Long-Lived Sleptons at a 100 TeV Proton Collider (and the LHC)


  Sho Iwamoto [1]  ,  Jonathan L. Feng [2]  ,  Yael Shadmi [1]  ,  Shlomit Tarem [1]  
[1] Physics Department, Technion
[2] Department of Physics and Astronomy, University of California

Long-lived charged particles (LLCPs), i.e., charged particles stable at the collider-detector scale, with a TeV-scale mass are motivated in several scenarios for dark matter. Their discovery at future hadron colliders will be extremely exciting and give significant implication for both particle physics and cosmology.

This talk, based on arXiv:1505.02996, is about collider searches for LLCPs, at a future proton-proton 100 TeV collider as well as at the 14 TeV LHC. We found that a 100 TeV collider with 3ab-1 data has a potential to discover the charged slepton, a benchmark candidate of LLCP, with a mass of 3-4 TeV (depending on the slepton mixing angle).
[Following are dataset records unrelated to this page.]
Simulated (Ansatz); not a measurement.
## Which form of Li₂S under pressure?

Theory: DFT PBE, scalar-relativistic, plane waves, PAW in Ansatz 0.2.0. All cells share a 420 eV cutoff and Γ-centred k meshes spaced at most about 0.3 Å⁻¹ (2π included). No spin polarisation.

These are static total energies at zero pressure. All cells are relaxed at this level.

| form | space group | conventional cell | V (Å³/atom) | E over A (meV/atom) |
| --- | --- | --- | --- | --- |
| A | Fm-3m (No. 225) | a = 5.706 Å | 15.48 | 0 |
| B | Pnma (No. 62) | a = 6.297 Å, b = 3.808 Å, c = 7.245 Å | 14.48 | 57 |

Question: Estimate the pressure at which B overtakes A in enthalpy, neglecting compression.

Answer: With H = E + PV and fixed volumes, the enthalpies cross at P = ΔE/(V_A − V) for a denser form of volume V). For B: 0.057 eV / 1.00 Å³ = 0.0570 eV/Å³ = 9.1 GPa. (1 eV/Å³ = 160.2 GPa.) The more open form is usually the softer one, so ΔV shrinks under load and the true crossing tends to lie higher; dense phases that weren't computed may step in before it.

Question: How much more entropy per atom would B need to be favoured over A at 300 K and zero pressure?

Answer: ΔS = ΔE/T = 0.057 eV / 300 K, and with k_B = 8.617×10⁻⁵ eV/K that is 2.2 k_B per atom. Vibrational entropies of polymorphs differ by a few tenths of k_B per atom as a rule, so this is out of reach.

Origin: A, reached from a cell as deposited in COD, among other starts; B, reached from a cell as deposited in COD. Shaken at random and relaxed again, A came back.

Through this work, we noticed a novel features of 100 TeV hadron colliders that affects the search. In such an extreme energy, some muons will be so energetic that lose their energy also via radiative process in the detectors, which we can utilize to distinguish LLCP from muons. We found 34% of background events are rejected with this discrimination.

I would like to focus on this novel feature, because they are not specific in LLCP searches and will important for future discussion of both detector design and collider phenomenology.